After my last huge post and a rather rough semester, it’s probably time for something a bit less esoteric. A simpler pen, a simpler review.
Jinhao pens tend to be fairly well made and they tend to more-or-less work out of the box–all for a decent price.
At first blush, the 51A looks like another Parker 51 clone. It’s even named the 51A.
The internals of the 51A are actually completely unique, at least compared to a Hero 616 or similar–pens that are literal copies of Parker’s design. So the 51A, in passing, looks very much like a Parker but it is superficial only. Jinhao didn’t just buy a bucket of nondescript 51 clone parts and cobble a “new” pen together.
The only reason I’m sticking-up for a $12 pen is because its reputation as just another cheap P51 ripoff isn’t fully deserved. This pen wrote out of the box. The same cannot be said about a lot of modern pens, both below and well above this price range. Yeah, it is clearly inspired by the Parker 51, but so was the Lamy 2000, Aurora 88, Waterman Taperite, Montblanc 14, Esterbrook Phaeton 300, OMAS 361, and . . . so. . .on. That’s not a measure of a bad or good pen–whether it writes or not is. And the Jinhao writes.

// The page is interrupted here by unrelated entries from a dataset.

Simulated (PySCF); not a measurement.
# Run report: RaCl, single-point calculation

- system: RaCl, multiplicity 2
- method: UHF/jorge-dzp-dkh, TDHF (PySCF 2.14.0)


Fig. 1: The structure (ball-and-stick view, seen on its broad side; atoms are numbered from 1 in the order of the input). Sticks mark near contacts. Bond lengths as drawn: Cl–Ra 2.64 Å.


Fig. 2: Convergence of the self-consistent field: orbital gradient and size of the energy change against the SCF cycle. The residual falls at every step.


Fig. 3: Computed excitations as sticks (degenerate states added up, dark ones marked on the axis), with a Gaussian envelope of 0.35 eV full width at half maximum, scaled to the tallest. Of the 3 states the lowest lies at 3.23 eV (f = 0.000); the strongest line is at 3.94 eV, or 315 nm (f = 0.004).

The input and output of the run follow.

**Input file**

That’s not to say Jinhao hasn’t outright copied old pen designs–they absolutely have, and continue to do so. This just isn’t a great example of that practice.
And I am definitely not saying this pen is better than, or even equal to, a Parker 51. It’s not. But I don’t think its trying to be, either.
The 51A is very light. The metal cap shifts the balance rearward when posted, but it isn’t that heavy and it posts deeply and securely, which mitigates the balance shift. The cap operates on a clutch mechanism like a Parker 51 and it works fairly well. The clip does what it is supposed to do with little drama.
The pen’s body is wood–I think this one is peach wood, or it was sold to me as such. Apparently peach wood wands, amulets, and so on are believed to keep evil spirits at bay in Chinese culture. At least according to Wikipedia. I thought that was a neat tidbit and it would make sense to use peach wood to make things one would be carrying on their person. In any case, the wood wasn’t exactly smooth out of the box, but I polished it a bit with some micromesh. Now it is smooth and organic feeling and aging rather well. Of course, there are a bunch of different materials available besides wood.
It fills with a cartridge/converter system. Jinhao uses a system that is vaguely patterned after the standard international system and people have had success making standard cartridges and converters fit. The pen did come with a Jinhao-branded converter so I haven’t had to mess around with trying to make other converters work.
Interestingly enough, this model can optionally be purchased with an open nib, if one likes the pen but prefers a larger nib instead of the hooded design.
For the price, this is a decent pen. The fit and finish is good enough, the pen writes, and the 51A line has some interesting options. I think this is a nice beginner pen or a good choice for someone who likes the aesthetic but who does not want or cannot get a Parker 51. I think there are a few better choices out there for this type of pen, but there are many that are far, far worse.
- It works.
- For the price, the fit and finish is acceptable.
- The pen will always live in the shadow of the Parker 51. The brand as a whole isn’t exactly known for its innovative design and this pen is no different.
- It’s a pretty dry writer.
- It feels really cheap. The wood is super thin and feels fragile. The capping mechanism works how it is supposed to but it feels like you’re dragging a brick through a gravel parking lot the whole time. Little details like that. On the other hand I think I paid $12 (shipped!) for this pen and the price has dropped since then–so like I said, probably acceptable for the price but don’t think for one minute you’ll get a pen on par with a Parker.
There really are a million alternatives. Just find one that suits you at the price you like. I do not recommend Hero pens, but the following are closely related and great alternatives. In general:
- Parker 51. Yep, I’m still that guy–save those pennies and find a user-grade aerometric Parker 51. You’ll never need a different pen in your life, you can give it to your grandkids when you die. The P51 will live happily ever after that. I’m not even a Parker guy and I believe it–these are good pens with an entire industry built around ensuring that they are in use for another 80+ years.
- Lamy 2000 or Pilot Vanishing Point
- Aurora 98, International, or modern Duo Cart
Closer to the 51A price range:
- Kaco Retro. A relative newcomer, and a pen that cannot truly be called a knock-off P51. These are cool little pens and easily my favorite non-premium option in this list. Such a whimsical, cool design with performance to back it up. Only $5 or so more than the Jinhao and worth every penny. Highly recommended.
- Wing Sung 601. This is still the best outright P51 clone, in my opinion. Wing Sung, like Jinhao, likes to copy designs but they built a better pen than Jinhao in this case. Around $10 more than the 51A.
- Wing Sung 618. Still a weird design, but still an interesting pen. $10-$13 more than the Jinhao.
- Clutch-type, metal cap.
- Parker 51-style folded steel nib in fine.
- The pen can be purchased with an open #5 nib instead.
- Peach wood.
- Various plastics and other materials are also available.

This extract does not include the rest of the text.